My busy schedule continues to thwart my blogging efforts so I’m thankful I can call on others to provide content for SW Oregon Architect. The following is another reprint from The Documentor, the newsletter of the Willamette Valley Chapter of the Construction Specifications Institute. In this instance WVC/CSI president Steven Leuck wrote the piece in the February 2015 edition as his “From the President” message to the WVC/CSI membership. 
With Steven’s permission, I’m republishing his article here on SW Oregon Architect for the benefit of those who read my blog but do not receive The Documentor. Steven discusses his experience with the design/build project delivery method. 
By Steven Leuck, President WVC/CSI
Design-Build. What’s the first thing that comes to your mind when you hear that term? About 20 years ago or so the term was a new one for me. I had been working for Philips Electric here in Eugene for about 5 years. Up until that time most of what we had been bidding and performing work on was competitively bid commercial, institutional and government projects. As it was explained to me at the time, design-build work would give us the opportunity to work as partners with the other MEP subs, architects, engineers and general contractors. This would put us into a better position to work out issues among ourselves as they arose rather than deal with them as adversaries. When I heard all this for the first time I was excited about the prospect of the design/build process. 
After completing a few design-build projects, I realized the method eased some of the anxiety inherent with the common design-bid-build process. It dawned on me that with the design/bid/build method, the moment you signed the contract, many people felt they were all in adversarial positions. The specifications were often used as guidelines to hammer on each other for either redress or absolution from responsibilities. None of this is enjoyable and it is certainly not a good way to spend a lifetime at this job. The contrast from that viewpoint alone was eye opening for me. 
But, is design-build right for every job and every contractor? Certainly not. Not all contractors, design professionals, and/or developers are well suited to this kind of partnership. Likewise, just as some projects by their very nature are better suited to this method, some projects are not good fits. Wisdom needs to be exercised in deciding which projects should utilize this method and who the team members should be. We could spend a lot of time talking about just these decisions alone. 
However, after all is said and done, the ability to work together with other trades, designers and owners to achieve an effective synergy is very rewarding indeed. Solutions to challenges are worked out with an eye towards cooperation rather than fault-finding. Cooperation is the key ingredient in this method to reach cost-effective solutions for all involved. 
All of this reminds me some of the primary objectives of CSI: “The mission of CSI is to advance building information management and education of project teams to improve facility performance.” How do we do that? Much like the design-build method, we rely on a number of factors such as team-building, cooperation, education, and constant development. 
Ancient biblical writ suggests that no part of the church is better than the other but rather we’re all important parts of the whole. Equally, I’d venture to say that no one part of the design-build team is more important than the others when considered in the aggregate. We are all equal in the task of bringing in a successful project. As we recognize that and work together to find the best solutions to the challenge that is construction, we will build on what we have done and create the synergy we need to become better and better at what we deliver. 
I am proud to be a part of CSI and proud of what CSI provides for its membership and others within the design professions and tradespeople. We make a difference in how things are done and the products we deliver.
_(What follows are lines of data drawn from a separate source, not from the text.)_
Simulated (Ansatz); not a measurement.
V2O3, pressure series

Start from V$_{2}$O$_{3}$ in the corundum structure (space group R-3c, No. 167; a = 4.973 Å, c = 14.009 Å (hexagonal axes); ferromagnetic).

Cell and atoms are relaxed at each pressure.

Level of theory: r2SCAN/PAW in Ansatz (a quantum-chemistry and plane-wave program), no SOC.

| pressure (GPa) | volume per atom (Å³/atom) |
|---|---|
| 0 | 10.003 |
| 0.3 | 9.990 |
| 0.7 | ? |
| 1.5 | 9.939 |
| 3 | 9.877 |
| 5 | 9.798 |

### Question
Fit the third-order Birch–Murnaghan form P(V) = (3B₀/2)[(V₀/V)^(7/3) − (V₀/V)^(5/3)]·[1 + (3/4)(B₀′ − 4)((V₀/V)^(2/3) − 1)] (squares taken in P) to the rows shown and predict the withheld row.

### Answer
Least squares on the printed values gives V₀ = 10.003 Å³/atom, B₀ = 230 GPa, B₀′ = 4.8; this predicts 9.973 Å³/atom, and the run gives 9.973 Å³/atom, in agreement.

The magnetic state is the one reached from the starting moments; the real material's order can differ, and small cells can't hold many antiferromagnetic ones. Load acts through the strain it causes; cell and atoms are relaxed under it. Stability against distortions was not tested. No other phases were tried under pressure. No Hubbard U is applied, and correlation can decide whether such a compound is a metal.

Saturday, February 7, 2015

Breaking News!

Work and extracurricular obligations are once again getting in the way of my blogging efforts, so I’m opportunely reposting two announcements first broadcast by AIA-Southwestern Oregon. Technically they aren’t exactly “breaking news” items but they are recent, welcome developments. I’m sharing them here for the readers of my blog who are not on AIA-SWO’s mailing list. 

AIA-SWO Has a New Website!
It's current! It's useful! It's easy to update! Welcome to YOUR new AIA-SWO website! 

We hope you find it to be a handy resource for checking the events calendar, reading (and sharing) the latest news, understanding the structure and initiatives of the chapter, and connecting with fellow members. This is still a work in progress, and we welcome your feedback….especially the "I love it!" kind. 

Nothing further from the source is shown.